Moreover, what we're voting for is either the status quo or a method that holds up the same party politics and prescribed voter disengagement we've always had. Why do this? Why not use the tools at our disposal to engage voters while eliminating the sad and disruptive facade of party ideology, the perverted personality contest that gives voice to the worst of our biases, and the total illegitimacy of most of the people and parties we elect? Why not create a system where we could be our best selves and describe the world we'd like to live in, and do so from a sober moment of calm reflection, rather than have all of our futures mangled by some real or imagined existential threat, trade war or industrial upheaval, or the whims of a lone wolf politician or the radicalized wing of a party's leadership?


Too, why is our electoral system premised on the hope that, with no help from the media, millions of people will commit to the sixty hours necessary to research and weigh the available candidates and policy points? Is there any evidence that even 1% of voters have ever done this? Every election cycle I hear conversations in which someone is attributing a policy stance or political ambition to a party or a leader with the weakest of such schemes on offer, or to which said person is actually opposed. You’d think that if your stated intention is to vote for the party offering the largest cuts to corporate taxes you’d figure out what party is intending to do so most aggressively. But apparently that’s too much effort.


But then we may wish to ask why we program a system of governance that operates in line with party policy, or on the political whims of one person, and not through something approximating citizen consensus? No government, in the history of Canada, has ever had majority support from the electorate. This is not how our electoral system was designed or, no surprise then, functions.

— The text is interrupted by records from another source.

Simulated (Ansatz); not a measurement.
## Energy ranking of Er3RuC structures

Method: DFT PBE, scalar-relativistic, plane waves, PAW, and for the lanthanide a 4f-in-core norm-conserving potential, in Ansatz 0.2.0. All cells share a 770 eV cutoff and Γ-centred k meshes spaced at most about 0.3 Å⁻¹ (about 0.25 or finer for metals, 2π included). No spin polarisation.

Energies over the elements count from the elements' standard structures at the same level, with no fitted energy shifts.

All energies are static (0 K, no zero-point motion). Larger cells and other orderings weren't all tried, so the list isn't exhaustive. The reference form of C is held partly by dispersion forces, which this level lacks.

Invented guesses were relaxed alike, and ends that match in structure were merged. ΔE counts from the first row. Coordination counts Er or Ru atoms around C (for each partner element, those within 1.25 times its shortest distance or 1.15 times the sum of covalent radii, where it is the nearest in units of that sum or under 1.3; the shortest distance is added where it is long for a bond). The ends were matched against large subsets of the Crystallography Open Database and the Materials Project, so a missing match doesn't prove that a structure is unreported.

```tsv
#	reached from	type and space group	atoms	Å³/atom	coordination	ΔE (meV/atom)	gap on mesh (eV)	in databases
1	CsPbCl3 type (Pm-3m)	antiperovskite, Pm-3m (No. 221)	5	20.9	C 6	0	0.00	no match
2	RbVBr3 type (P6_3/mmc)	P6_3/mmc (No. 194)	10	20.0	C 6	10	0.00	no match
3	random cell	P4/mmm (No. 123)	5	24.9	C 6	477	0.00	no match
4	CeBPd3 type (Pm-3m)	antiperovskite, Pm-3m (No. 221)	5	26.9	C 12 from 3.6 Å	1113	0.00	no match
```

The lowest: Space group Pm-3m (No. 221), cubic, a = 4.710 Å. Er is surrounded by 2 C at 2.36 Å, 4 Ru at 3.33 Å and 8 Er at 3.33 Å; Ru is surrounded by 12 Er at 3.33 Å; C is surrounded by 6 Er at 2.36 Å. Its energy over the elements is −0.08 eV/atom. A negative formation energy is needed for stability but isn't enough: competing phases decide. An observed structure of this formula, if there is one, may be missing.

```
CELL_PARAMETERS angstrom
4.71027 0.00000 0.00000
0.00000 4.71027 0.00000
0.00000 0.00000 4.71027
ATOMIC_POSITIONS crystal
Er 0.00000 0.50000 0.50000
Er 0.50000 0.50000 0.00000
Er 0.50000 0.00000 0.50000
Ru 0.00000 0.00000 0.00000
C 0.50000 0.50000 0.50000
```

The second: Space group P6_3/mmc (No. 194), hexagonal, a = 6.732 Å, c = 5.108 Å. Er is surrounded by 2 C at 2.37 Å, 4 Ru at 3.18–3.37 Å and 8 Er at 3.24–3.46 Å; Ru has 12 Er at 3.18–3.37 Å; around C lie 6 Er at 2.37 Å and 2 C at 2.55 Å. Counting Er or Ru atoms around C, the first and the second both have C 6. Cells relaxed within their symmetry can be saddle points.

And why is the work of governing executed by a selection of particularly egoistic and argumentative ex-lawyers, accountants, and business people preoccupied by their own private agendas, profiteering, and post-career schemings? (We've all watched people enter politics middle-class and leave after a decade on a government salary as a millionaire industry lobbyists and business consultant.) Why is this a deliberate design feature? Why not have this work done by politically disinterested public servants who would at least be immune to the legally sanctioned bribery and unmoved by any of the arbitrary distortions created by election cycles?


Why, too, do we still live in a place and at a time when the minister of the environment, say, is not required even to be so much as scientifically literate? Where the minister of education needn't have an education, nor have taught at any level? It's wacky. To me that's worse than not having ministers of the environment or education at all. I mean, you wouldn't have a minister of finance lacking in basic numeracy skills. What, exactly, is the difference?


I'd like it if we removed the needlessly wasteful and adversarial party system and provide the electorate dozens, hundreds, or even thousands of questions about their preferences on a wide range of issues. Instead of voting every four years (based almost entirely on who was least embarrassing during the final debate or otherwise being subconsciously compelled by your bias for gender, race, or sexual orientation, height, weight, hair style, or regional accent, etc...) why not give people all the time they need to complete a survey (that may be filled out in full or in part and updated at any time) to uncover where we as nation actually sit on relevant issues? What, are you one of these people who would argue that the current state of technology is sufficient for my taxes, banking, global financial markets and international trade and diplomacy, and all of humanity's daily communications – but is insufficient for my vote or some survey results? Uhh, okay.


And what of referendums? To me, our electoral system and government is something like professional sports. There are these bureaucrats who form various teams, each with their own coaches, management, and ownership. The public, who fund the whole project by paying for stadiums and buying tickets, merchandise, etc are allowed to watch games, vote on a game's MVP, and choose the make-up of the annual All-Star team. Some wish to call this “participation”. But that seems more silly than serious. The only thing more so would be if the pitcher and designated hitter (who've played for twenty years, were selected to the team for the skills they bring, and are paid $3 million to expertly fill this position) walked off the field in the eleventh inning of the World Series, calling random members of the public to take their place. This, to me, is what a referendum is.